What you say at (1) is not gonna be true anymore: with all the open courses and other high quality learning resource available online for free, at least in the IT/CS/Math and even physics are, we'll have a huge number of mostly self educated professionals, and in areas like software where a nice portfolio of projects trumps any fancy diploma they will be very valued and employable! And they will also be put in a position of selling themselves short by comparing themselves with western Europe or US schooled people (the guy with a diploma from a fancy US uni will have the guts to ask for far more than someone with a diploma from an Indian uni, even if he is less competent! ...and this is the best case scenario: if, let's say, a Harvard schooled guy is stupid enough to ask for less than he's worth, anyone else will have to make do with even less than he does!) and they will accept worse deals. And that's the danger I'm talking of: this will make all employers expect more for less, from everyone!

About (4), indeed, having a family to take care of greatly restricts your mobility (and I bet this is what the guys doing US immigration policy bet on!) - but you can avoid the issue before it happens: take a better look at other options besides US as most EU countries have more flexible VISAs and such (yeah, having to speak German - Berlin area seems to be shaping up as Europe's SV nowadays - and French and maybe Spanish or something else fluently on top of English is hard, especially for techies with not so good language and social skills, but it opens up a lot of doors and gives you more bargaining power for yourself).


for what it's worth the salary of a mid-level manager in India is half of what an equivalent position will fetch in Korea (this surprised me greatly at first).
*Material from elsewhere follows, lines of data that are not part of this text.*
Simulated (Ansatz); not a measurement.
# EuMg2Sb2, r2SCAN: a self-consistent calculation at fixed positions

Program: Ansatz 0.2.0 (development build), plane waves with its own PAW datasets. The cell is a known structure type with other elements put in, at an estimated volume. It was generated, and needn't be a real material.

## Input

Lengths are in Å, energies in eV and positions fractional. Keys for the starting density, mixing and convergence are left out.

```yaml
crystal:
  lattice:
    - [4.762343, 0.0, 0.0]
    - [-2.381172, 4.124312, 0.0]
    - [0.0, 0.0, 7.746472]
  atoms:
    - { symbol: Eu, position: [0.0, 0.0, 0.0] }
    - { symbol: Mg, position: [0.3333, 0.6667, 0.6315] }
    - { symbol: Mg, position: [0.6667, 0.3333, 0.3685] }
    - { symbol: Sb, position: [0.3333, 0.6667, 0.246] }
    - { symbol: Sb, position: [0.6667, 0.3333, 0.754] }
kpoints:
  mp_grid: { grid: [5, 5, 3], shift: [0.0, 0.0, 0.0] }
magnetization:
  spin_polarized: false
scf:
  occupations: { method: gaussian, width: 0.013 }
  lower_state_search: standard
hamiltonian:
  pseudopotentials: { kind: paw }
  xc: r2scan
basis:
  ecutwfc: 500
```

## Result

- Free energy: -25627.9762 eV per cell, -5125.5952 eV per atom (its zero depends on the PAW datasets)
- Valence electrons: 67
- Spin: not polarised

with South Korea's GDP per capita being 10x that of India, I would've expected a more than 2x difference. So this would imply a much lower difference between manager and worker incomes in Korea than in India. Basically Korea's better social equality smooths down what should've been a 5x-10x difference to a mere 2x one ...then again, my understanding of East Asian economies is not very good, and they are know to be economically "weird", so I may be quite wrong on this.